Returning To A Place Of Trauma And Reclaiming What Was Yours
The day I acknowledged I had spent the past ten years stuck in abusive relationships felt like a new beginning. Seeking professional help was one of the few decisions I will never look back on. I understood that the road to recovery wouldn’t be easy. I knew that it’d be a long and painful road. What I didn’t realize was it wouldn’t be a straight one.
I recently came back to the city where it all happened, and I honestly thought I was going through a relapse. I came to question if all the work I had done had all been for nothing and wondered if I wasn’t doing as well as I thought.
Life after trauma is full of triggers, making it difficult to envision life as it used to be, that is, trauma-free. Physical places that remind you of what happened become the number one places to avoid. There is always the risk of running into the people that hurt you. But it isn’t just that. These places become synonymous with pain, abuse, and being silenced. It was as if by returning there, I’d transform back into the miserable person I used to be.
What makes it even harder is when people you care for still live in those places.
Should you restrict yourself forever? It seems like a high price to pay, especially when you were never to blame in the first place.
Regardless, for years, I avoided two cities that I considered tainted for all eternity. Just the thought of going back for more than twenty-four hours made my skin crawl.
When I got offered the opportunity to come back, I was curious to know what it would feel like to spend a couple of days there by myself. I felt much better and was convinced going back would not affect me. But what happened surprised me. It was worse than before.
The minute I arrived, my stomach tightened. I felt everyone’s eyes on me. At every corner, I thought I recognized someone from my past. I had spent so long in this place that every street sparked a nasty memory. They were so clear it was as if it had just happened. I locked myself inside. I looked through the windows at all the people chatting, laughing, and getting on with their lives. What was wrong with me that I couldn’t even walk in the street?
It felt like a step back.
What infuriated me the most was that, after all this time, I was still restricting myself and adapting my behavior to theirs. As if those responsible had not only gotten away with it but now owned entire cities where I still wasn’t allowed to exist.
I went out for a few minutes (I had to eat). The next time it was a little longer and the following time even longer. I lost myself in museums and crowds of reassuring tourists. The city didn’t get friendlier as the days went by, yet the panic slipped away.
Years ago, I stayed quiet and let others convince me the problem was me. Today, I knew where the distress was coming from. I knew the reason as well as the words to describe it. If asked, I could answer, and that makes all the difference.
A big part of the recovery is to acknowledge what has happened. Once you do, you will never be the same person. The minute you start voicing your side of events, the truth becomes yours again. And day by day, so will the streets.
Every day, someone new tarnishes our newsfeeds by questioning why victims of harassment remain quiet for so long before speaking up. To them, fear and shame are still not good enough reasons.

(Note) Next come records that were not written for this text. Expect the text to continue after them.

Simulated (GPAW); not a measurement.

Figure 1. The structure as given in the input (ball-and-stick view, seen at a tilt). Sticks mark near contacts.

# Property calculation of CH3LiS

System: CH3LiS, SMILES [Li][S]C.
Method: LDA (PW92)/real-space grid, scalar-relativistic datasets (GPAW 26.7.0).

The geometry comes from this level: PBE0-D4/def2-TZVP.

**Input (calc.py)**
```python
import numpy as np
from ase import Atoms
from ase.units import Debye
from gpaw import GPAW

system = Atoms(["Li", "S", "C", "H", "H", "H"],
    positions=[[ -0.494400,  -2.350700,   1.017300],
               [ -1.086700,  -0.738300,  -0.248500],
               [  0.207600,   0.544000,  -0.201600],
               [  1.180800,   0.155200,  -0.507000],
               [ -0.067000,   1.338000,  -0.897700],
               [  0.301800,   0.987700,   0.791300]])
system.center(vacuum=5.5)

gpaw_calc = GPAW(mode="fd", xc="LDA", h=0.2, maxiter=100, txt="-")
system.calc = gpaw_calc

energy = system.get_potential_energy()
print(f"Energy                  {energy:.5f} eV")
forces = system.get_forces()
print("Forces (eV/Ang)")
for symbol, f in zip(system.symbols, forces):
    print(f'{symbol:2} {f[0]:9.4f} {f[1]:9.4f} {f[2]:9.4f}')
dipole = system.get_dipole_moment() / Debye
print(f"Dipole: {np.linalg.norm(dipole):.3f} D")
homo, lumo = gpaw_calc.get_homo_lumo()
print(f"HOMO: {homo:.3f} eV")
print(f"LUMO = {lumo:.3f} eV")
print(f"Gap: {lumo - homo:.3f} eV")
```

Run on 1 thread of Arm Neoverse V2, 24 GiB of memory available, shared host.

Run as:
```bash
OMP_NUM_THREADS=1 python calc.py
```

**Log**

But what about the forms of trauma that are still not part of everyday conversation? Those that leave fewer marks on your body, but no less in your mind. Those that haven’t made it into textbooks yet. If I didn’t know what was going on back then, I’m sure others don’t know today. Understanding what happened to you is as part of the recovery as getting back into your daily life. It can take a long time to fully understand something that most people don’t even know exist.
Being triggered might never completely disappear from my life. I still have nightmares of someone snapping their fingers and bringing me back. But even if this did happen, it wouldn’t be the same because I know I would refuse to keep quiet.
I don’t love those streets. I probably never will. But I can at least walk them today without feeling like I’m trespassing.